If you study any other related field like math or physics you become accustomed to learning a formal system for the context of a particular problem.

CS students tend to have this weird careerist view where every page just directly help them get a job.






Most undergrad CS students want a practical/engineering curriculum. They are not really there for theory, but for a long time that's how CS departments operated, unless maybe you were at an engineering school.

Schools are so desperate to keep up enrollment numbers today that many have capitulated and are giving students what they want instead of what the faculty thinks they need.


> Most undergrad CS students want a practical/engineering curriculum.

If all someone wants is the practical benefits of programming and has no interest in the underlying theory, they shouldn't waste their their time and money on a CS degree. All the practical information is available for free or at very low cost.


The same applies to CS, so you're missing something else -- skilled tutors and the campus experience.

At least in the U.S., many students are paying upwards of a $100k for a four-year degree. That better be one hell of a "campus experience" and some next-level "skilled tutors".

Call me a hopeless optimist, but I think there's a better way out there.


How about an AI-tutor? Actual professors don't have time to adapt their teaching to every indfividual studen's knowledge background. But AI might.

Universities should start their own AI-tutor development programs, in co-operation with others because, only way AI-tutors can become better is by practice practive practice.

So I'n not sure if this is a new viewpoint or not, but it is not only students that need training, it is also teachers who need to be trained more in teaching. AI is all about "training", understanding is about training. Training is the new paradigm for me.


But, a lot of employers demand a degree.

Maybe so, but we shouldn't be doubling down on expensive and time consuming degrees in the name of ill-conceived credentialism. That hurts everyone except the universities profiting off of it.

How does that mean anything to the people who need to be employed to continue living? We're not the ones with the ability to change this.

There is a big difference between being practically minded and the allergy to learning anything which doesn’t translate to resume keywords. SICP will teach you more about JavaScript, python, etc than most anything.

> Most undergrad CS students want a practical/engineering curriculum.

Somewhat understandable considering that student loans put you into indentured servitude unless you have rich parents. Although I still think they're shortsighted. A good CS graduate should understand that programming languages are just syntactic sugar over the underlying concepts and have little trouble translating/picking up the basics of new languages.

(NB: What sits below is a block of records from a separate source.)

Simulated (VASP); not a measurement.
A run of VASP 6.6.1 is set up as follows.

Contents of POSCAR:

> They are not really there for theory

Is that why they are so bad at adapting to foreign languages and frameworks? Maybe they should go back to the basics.


You are comparing mathematicians to programmers.

A more fair comparison is engineering or applied math major, not pure math at MIT.


I dont think so. SICP isn’t abstract algebra, it’s just unlikely to be the exact syntax you will use at your job.

Engineers rarely do laplace transforms by hand either.

The book is written for 1st year stem undergrads at MIT. So maybe 2nd or 3rd year at state school.